In an interview with EE Times, Zach Littlesenior director of hardware and firmware development at Argo AI, described Argo lidar as “unique.” He cited three factors: the use of a wavelength above 1400nm, a single photon, and a 360-degree horizontal field of view.

A single photon generated by Argo’s Geiger-mode lidars is critical to sensing objects with low reflectivity, according to Argo. Operating at higher wavelength, above 1400nm, gives longer range and higher resolution.

A full field of view is also important, added Little. While Argo’s lidar is a ToF flash lidar, it sits on top of a mechanically rotating pedestal, giving it a 360-degree horizontal field of view.

To Argo’s credit, the company isn’t pitching its lidar as a panacea. Little acknowledged compromises are inherent in the technology. In his opinion, in developing lidars, it is vital that the self-driving car’s perception team know exactly the perception problems it wants a lidar to solve, as well as the tradeoffs necessary to the solution.

Dark targets

It turns out that detecting dark targets, like black cars, is a challenge for most lidars.

For example, if the target is a white car, 80 percent of the light hit by a lidar will come back. “But there are dark cars in the market that less than 1% of the light comes back,” said Little.

That got Argo thinking of what happens in an unprotected left turn and you want to see if there’s a car coming. “Being able to see a 10 percent target at 200 meters wouldn’t help you,” he said. In developing its lidar, Argo’s team determined that its lidar should be able to see dark targets even when those targets are still farther up the road.

Pierrick Boulay, market and technology analyst at Yole Développement (Lyon, France), told EE Times, “Reflectivity of object is key for all lidar manufacturers. This is linked to the detection range.” But using “single photon detection,” as in Argo’s lidar, could “improve the detection, even for low reflectivity objects,” he added.

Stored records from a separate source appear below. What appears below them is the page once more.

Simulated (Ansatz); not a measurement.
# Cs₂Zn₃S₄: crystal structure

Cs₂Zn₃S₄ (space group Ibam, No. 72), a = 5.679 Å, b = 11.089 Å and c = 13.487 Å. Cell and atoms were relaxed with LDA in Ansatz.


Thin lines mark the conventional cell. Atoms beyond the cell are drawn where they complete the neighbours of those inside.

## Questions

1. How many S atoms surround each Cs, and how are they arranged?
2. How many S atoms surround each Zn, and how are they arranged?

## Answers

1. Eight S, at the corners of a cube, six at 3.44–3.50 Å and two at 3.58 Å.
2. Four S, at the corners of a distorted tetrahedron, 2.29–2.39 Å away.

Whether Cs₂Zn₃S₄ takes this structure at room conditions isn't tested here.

A case in point is a demo carried out at the 2019 Frankfurt Motor Show. BMW painted its X6 “Vantablack” which has reflectivity around 1 percent, said Boulay. “Ouster tested its lidar on this car. The outcome [in its PR stunt] was that the lidar still saw the car, but the detection range was reduced.”

(Source: Argo AI)

Why go above 1400nm?
The use of wavelength above 1400nm in Argo’s lidar also contributes to its ability to see dark targets. Higher wavelength is “the biggest knob you have to determine how much [light] you can get back off the target,” explained Little.

The majority of lidar makers are using 905nm, but 1550nm is “gaining momentum today,” observed Boulay.

Longer wavelengths are in the works at Luminar, AEye, Cruise, Baraja, Aurora (previously Blackmore), Scantinel Photonics (Ulm, Germany), Innovusion (Sunnyvale, Calif.), or SiLC (Monrovia, Calif.), he noted, although the list isn’t exhaustive. Boulay sees that 1550nm will be increasingly deployed for lidars using silicon photonics.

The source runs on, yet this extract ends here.